Efficient Binary Search

Edit :
Here I have proposed 3 modified binary search functions namely mod_bsearch1(), mod_bsearch2() and mod_bsearch3().
Out of these 3, mod_bsearch3() is most efficient so please use mod_bsearch3() for benchmarking purposes.

Binary search is way more efficient than linear search.
The traditional binary search is generally coded as follows:

bool bsearch(int array[], int size, int *loc, int val)
{
	int first, mid, last;
	int count;

	first = 0;
	last = size - 1;
	count = 0;

	while(first <= last)	//Unless first and last crosses each other
	{
		printf("Pass %d\n", ++count);
		mid = first + (last - first)/2;
		
		if (val == array[mid])
		{
			*loc = mid;
			return true;
		}
		else if (val < array[mid])
			last = mid - 1;
		else
			first = mid + 1;
	}
	
	return false;
}

Now what if val < array[first] or array[last] < val in any pass ?
If any of the above tests is true then clearly element is NOT in the given list. There is absolutely no point in searching till last crosses first.

So let’s code the modified binary search:

1) mod_bsearch1()

bool mod_bsearch1(int array[], int size, int *loc, int val)
{
	int first, mid, last;
	int count;

	first = 0;
	last = size - 1;
	count = 0;

	while(array[first] <= val && val <= array[last])
	{
		printf("Pass %d\n", ++count);
		mid = first + (last - first)/2;

		if (val == array[mid])
		{
			*loc = mid;
			return true;
		}
		else if (val < array[mid])
			last = mid - 1;
		else
			first = mid + 1;
	}
	
	return false;
}

To our surprise this modified code is more efficient that the traditional one. Let’s check the performances of both the codes.

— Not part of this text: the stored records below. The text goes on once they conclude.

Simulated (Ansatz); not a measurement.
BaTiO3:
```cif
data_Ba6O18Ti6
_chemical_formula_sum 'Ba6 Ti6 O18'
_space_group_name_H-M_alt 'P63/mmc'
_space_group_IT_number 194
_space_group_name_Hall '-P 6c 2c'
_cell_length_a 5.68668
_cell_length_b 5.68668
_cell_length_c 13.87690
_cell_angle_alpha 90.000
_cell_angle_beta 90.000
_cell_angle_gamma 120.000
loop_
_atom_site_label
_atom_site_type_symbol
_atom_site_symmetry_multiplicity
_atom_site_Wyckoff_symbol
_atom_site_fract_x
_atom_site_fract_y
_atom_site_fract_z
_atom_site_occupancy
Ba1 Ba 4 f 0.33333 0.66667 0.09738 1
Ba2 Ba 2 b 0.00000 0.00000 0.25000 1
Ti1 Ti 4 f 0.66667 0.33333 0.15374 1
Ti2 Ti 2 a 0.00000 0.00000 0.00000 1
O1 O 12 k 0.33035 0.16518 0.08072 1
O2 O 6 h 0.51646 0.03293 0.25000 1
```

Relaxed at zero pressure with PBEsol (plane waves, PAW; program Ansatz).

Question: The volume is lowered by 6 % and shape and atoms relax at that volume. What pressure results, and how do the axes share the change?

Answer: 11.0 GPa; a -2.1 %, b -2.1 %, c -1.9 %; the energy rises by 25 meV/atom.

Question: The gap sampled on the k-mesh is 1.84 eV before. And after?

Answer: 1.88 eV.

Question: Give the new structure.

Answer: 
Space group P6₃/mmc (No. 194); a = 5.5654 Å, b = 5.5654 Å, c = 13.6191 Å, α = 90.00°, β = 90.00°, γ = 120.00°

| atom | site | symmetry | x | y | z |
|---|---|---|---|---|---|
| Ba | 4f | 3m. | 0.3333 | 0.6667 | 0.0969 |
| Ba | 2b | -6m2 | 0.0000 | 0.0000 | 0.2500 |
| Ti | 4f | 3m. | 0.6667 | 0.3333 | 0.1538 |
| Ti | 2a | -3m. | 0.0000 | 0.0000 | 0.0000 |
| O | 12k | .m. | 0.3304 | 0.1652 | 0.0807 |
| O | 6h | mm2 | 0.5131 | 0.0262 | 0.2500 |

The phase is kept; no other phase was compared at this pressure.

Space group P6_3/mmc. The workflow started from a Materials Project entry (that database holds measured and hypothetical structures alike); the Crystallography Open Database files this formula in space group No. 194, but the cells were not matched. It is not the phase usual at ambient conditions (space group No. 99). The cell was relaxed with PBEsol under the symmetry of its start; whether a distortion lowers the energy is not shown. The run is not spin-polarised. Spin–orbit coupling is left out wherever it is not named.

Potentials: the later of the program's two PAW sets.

main() can be coded as follows :

#include <stdio.h>
#include <stdbool.h>

#define SIZE 10

bool bsearch(int [], int , int *, int);
bool mod_bsearch1(int [], int , int *, int);

int main(void)
{
	int loc, val, i;
	int array[SIZE];
	
	printf("Enter 10 elements : ");
	for(i = 0; i < SIZE; i++)
	scanf("%d", &array[i]);
	
	printf("Element to be searched : ");
	scanf("%d", &val);
	
	printf("\nTraditional Binary Search: \n");
	if(bsearch(array, SIZE, &loc, val))
		printf("%d was found at location : %d\n", val, loc);
	else
		printf("%d was Not Found!\n", val);
	
	printf("\nModified Binary Search: \n");
	if(mod_bsearch1(array, SIZE, &loc, val))
		printf("%d was found at location : %d\n", val, loc);
	else
		printf("%d was Not Found!\n", val);

	return 0;
}


$ gcc binary.c -o binary
$ ./binary
Enter 10 elements : 2 4 6 8 10 12 14 16 18 20
Element to be searched : 9

Traditional Binary Search:
Pass 1
Pass 2
Pass 3
Pass 4
9 was Not Found!

Modified Binary Search:
Pass 1
9 was Not Found!

Wow! Traditional binary search took 4 passes to know 9 isn’t there in given array whereas the modified version took just 1 pass. That’s pretty impressive! But how did it happen ? And is modified binary search always more efficient than traditional binary search ?
Let’s find out.

Analysis:
Now let’s compare the traditional binary search function (bsearch()) and modified binary search function (mod_bsearch()).
It’s clear that if an element to be searched is in a given array then no. of passes in traditional binary search and modified binary search will be same as modified version alters the logic of traditional binary search only if element to be searched falls outside the bounds.
Now what if element to be searched is NOT in a given array ?
For that purpose let’s consider the worst cases:
1) array of 1 element and
2) array of 2 elements
as every other array falls to these two sub arrays eventually (if element is not found till the end).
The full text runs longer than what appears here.